The Buckley v. Valeo Decision of 1976

The Buckley v. Valeo ruling of 1976 was a pivotal Supreme Court decision that shaped modern campaign finance law in the United States. The case emerged from challenges to the Federal Election Campaign Act (FECA) of 1971 and its 1974 amendments, which were passed in the wake of the Watergate scandal to address corruption and enhance transparency in federal elections. Congress had concluded, by overwhelming majority, a set of regulations to prevent corruption with the passage of the FECA Amendments.
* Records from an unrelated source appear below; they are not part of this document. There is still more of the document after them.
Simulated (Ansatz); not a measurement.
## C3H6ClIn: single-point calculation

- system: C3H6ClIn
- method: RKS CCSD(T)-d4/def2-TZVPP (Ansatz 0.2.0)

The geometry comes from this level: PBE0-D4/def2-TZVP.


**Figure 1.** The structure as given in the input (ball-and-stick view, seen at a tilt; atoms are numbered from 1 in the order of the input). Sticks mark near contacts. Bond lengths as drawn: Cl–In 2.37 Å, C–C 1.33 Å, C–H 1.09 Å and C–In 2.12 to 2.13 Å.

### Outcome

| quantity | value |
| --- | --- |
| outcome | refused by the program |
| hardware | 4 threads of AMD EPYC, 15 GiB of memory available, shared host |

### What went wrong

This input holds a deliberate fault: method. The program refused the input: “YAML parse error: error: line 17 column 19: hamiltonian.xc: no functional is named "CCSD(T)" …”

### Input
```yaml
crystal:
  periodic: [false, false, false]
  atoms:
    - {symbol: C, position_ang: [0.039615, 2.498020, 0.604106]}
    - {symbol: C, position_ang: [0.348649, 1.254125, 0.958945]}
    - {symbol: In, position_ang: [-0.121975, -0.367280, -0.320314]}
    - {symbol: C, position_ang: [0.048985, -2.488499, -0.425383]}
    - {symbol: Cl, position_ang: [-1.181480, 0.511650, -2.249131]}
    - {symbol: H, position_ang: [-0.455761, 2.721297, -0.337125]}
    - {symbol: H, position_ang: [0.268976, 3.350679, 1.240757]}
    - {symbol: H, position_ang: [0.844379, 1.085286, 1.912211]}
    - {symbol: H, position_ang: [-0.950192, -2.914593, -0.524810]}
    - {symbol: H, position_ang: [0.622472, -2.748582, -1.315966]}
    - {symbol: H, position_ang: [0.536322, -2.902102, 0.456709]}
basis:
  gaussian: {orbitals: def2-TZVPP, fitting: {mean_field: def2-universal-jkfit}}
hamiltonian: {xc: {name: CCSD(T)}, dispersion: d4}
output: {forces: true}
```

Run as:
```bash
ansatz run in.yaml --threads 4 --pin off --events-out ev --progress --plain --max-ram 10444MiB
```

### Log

The Supreme Court’s decision in Buckley v. Valeo addressed the constitutionality of the Amendments, and a year after enactment, effectively overruled the will of Congress and the American people, with a ruling significantly weakening key aspects of the law including the spending limits. The ruling connected money with speech, allowing unlimited money in politics and removing restrictions on spending by outside groups.
The case was one of the first major legal challenges to modern campaign finance laws. It addressed fundamental questions about the balance between regulating money in politics and protecting constitutional freedoms, setting the stage for decades of legal and political debate over campaign finance reform.
In 1975, a group of plaintiffs, including Senator James L. Buckley (R-NY) and former Democratic presidential candidate Eugene McCarthy, filed a lawsuit in federal court. The plaintiffs argued that the FECA’s contribution and expenditure limits, along with the structure of the FEC, violated their constitutional rights, particularly free speech and equal protection. The key questions before the court were:
- Are limits on contributions to candidates constitutional?
- Can the government cap how much candidates spend on their own campaigns or overall campaign expenditures?
- Can individuals or groups be restricted from spending money independently to support or oppose candidates?
- Are provisions for public funding of presidential campaigns constitutional?
- Does the method of appointing FEC commissioners violate the separation of powers?
The Court ruled that limits on contributions to candidates were constitutional because they served a compelling government interest in preventing actual corruption and the appearance of corruption in the political process. Contributions directly link donors to candidates, creating a potential for quid pro quo corruption. The Court found that limiting contributions did not overly burden free speech, as organizations and the donor class could buy politicians in other ways.
The Court invalidated limits on candidates’ overall campaign expenditures and on personal spending from their own funds, as the limits were seen as a direct restriction on political expression and communication. Political spending was equated with political speech, as it enables candidates to disseminate their views to the public. Their rationale was, unlike contributions, independent expenditures posed less risk of corruption because they were not coordinated with candidates. The decision also changed the ways in which Congress appointed commissioners of the FEC and weakened spending and disclosure rules.
Justice White led in opposition to the ruling with a strong dissent, stating that allowing unlimited political spending was a “mortal danger”, arguing that limits on expenditures were necessary to achieve the same anti-corruption goals that justified contribution limits. He expressed strong concerns that striking down expenditure limits undermined the broader purpose of the law; to ensure fairness in the electoral process and reduce the influence of wealth in politics. He believed that unlimited expenditures, even from a candidate’s personal funds, could create undue disparities between candidates and distort democratic competition. Justice White highlighted the importance of limiting the role of money in elections to create a level playing field, ensuring that candidates could compete based on their ideas rather than their financial resources. “
In a narrow decision, led by the new Justice Lewis Powell, the Court effectively decided to protect money and give those with it a distinct advantage in federal elections, concluding that preventing corruption was less important than the opinion of those with money. This decision set precedent for future campaign finance challenges and additional weakening of our anti-corruption laws.